August 31, 2012

How Things Go

".. And how are Things going...?"

The all famous question, newly adoptive parents hear all too often.


We then feel the slight urge (which we control), to blast: "Don't you see the circles under my eyes, I haven't slept in weeks", and things like, "I'm at my wits end in all this!", but we gracefully announce "Things are well here, how are you?"

As newly adoptive parents we feel obligated to inform you that things are ‘going great’. After all, we are humbled that our Lord had allowed us to adopt, children are a blessing from Him, and yet, we feel overwhelmed, discouraged, drained, frustrated....you name it, we are it.

If we do inform you (which barely happens, remember, we're grateful), about our real state of condition,  we could easily live without those  comments like, "Yeah, they come with a lot of baggage", "You wanted it that way", "Oh, you'll be able to manage", to well meant practical advice as " Well, just force her to wear that jacket, shoes, eat that food, etc", and "Be understanding and give it time". HAH!



Don't get me wrong, this entry is not meant to be a discouragement for prospective adoptive parents who think about adopting an older child, and interestingly most adoptive parents of older children go through something very similar, and things do settle after a year or so.

But as for now, we're on week 5 and far from 'the year mark that makes everything better'. I found out so, that talking to other adoptive parents that are in the same boat, to be like oil to the soul.

I mean, really, who understand better than the one who had been there and done it, or is currently faced with he same issues as you are.
Venting to another adoptive Mom, who was just told by her newly daughter, that her food was disgusting, the hair 3 hour AA-style she gave her stupid, or the clothing not good enough, even could make you giggle at the end of your conversation. Knowing you’re not alone and your situation is not all awkward and singular, gives this new period of adjustment a new perspective.

When we adopted M+G a year and a half ago, I didn't dare to talk or vent to other Adoptive parents of older children.  I felt my situation was bizarre enough and by nature, I’m not a complainer.
Shame on me, too that the bonding with our new children didn't happen! I stood there with our now ’shattered and destroyed' family structure, thinking it was ALL ME and my fault, and wondered what I was doing wrong.
After about 2-3 month of M+G being with us, and my home and state of mind slowly had taken the appearance of an insane asylum, I found the courage to get help.

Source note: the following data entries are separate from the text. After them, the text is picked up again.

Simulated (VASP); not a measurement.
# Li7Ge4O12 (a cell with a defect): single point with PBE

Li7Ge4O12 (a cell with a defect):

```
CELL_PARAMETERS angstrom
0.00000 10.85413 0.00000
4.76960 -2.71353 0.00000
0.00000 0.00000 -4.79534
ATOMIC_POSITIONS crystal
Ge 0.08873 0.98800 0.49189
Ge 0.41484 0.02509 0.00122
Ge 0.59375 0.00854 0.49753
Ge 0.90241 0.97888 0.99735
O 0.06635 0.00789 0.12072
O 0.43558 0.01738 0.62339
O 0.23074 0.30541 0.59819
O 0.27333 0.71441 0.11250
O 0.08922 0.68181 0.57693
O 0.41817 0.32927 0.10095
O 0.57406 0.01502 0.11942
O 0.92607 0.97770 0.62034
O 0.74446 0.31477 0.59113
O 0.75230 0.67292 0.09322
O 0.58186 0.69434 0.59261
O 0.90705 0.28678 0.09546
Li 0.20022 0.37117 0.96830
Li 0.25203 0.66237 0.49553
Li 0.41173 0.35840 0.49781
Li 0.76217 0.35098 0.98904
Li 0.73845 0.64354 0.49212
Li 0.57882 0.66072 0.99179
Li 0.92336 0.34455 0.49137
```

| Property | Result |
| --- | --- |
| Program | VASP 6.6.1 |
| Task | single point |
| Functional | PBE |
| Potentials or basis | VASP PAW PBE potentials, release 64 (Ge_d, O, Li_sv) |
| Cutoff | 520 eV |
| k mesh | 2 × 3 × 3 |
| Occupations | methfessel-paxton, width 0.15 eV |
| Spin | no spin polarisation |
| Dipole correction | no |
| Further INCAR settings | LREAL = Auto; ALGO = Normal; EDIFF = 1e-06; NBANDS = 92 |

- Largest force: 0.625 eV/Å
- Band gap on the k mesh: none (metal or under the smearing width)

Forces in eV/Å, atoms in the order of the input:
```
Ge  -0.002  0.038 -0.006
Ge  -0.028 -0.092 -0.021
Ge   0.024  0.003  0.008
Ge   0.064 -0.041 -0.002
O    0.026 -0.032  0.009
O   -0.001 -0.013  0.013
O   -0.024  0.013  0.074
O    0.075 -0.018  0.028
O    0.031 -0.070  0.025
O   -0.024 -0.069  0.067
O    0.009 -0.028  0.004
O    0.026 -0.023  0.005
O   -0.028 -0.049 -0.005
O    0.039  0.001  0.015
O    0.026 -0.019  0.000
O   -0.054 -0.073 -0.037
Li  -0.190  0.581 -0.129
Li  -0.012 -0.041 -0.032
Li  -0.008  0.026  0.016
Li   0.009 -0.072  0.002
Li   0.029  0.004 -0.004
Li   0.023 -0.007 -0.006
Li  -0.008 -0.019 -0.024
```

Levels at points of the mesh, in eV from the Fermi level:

And yes, you adoptive Mom! I know you and if I ask you how you are doing with your newly adopted (older) child or children, and you answer with "Oh, were doing so well", you're either drowning yourself in blue pills or you are Jesus Himself and can, without any carnally human emotions, mercifully and gratefully love the ungrateful, unloving newly adopted child that just slammed the door in your face, because she got upset at you for not buying her a new 5th pair of shoes. Or how do you take it on day 23 of your newly adopted child being home, and after cooking another delicious and nutritious meal for your family (you already try to adjust your cooking to the new situation and cook very basic dinners), the new child turns up her nose and blast out "Disgusting, you know I don't like your cooking. You cook your food and eat yours, I cook mine later!" Yes, you keep your calm and nice, don't you?! Still doing fine newly adoptive mom?

We can be understanding and empathetic, but there comes a point when the best of us had enough of dealing with ungratefulness and no appreciation for all the work you put into your family. Older child adoption comes with a challenge, there's no way around it.
You may wonder "Why do they act like this?" You may even know they came from an economical very weak background and had minimal to nothing. The referral pic may show your adopted child in an over-sized dirty old dress, malnourished, bad skin, worn out high heels (oh yes she did at age 11ish), and yet, they seem to never be satisfied with what you have to offer to them. The 5 new pair of shoes, the cabinets stacked with new clothing, the ability to eat 4-5 meals a day, a roof over your head, a superb education....you name it, they get it and yet, you hear them complain, whine and ask for more.

Aren't we are the same way towards our Heavenly Father? He has given us so much, but we still complain, whine and ask for more. Yet, He loves us with mercy and grace.

Week 5 of "another older child adoption", I try to get gracefully and mercifully through another day.
None other time then throughout older child adoption, were my eyes opened that wide on how Jesus must sees us. The complaining, whining, unsatisfied, “have it all” me.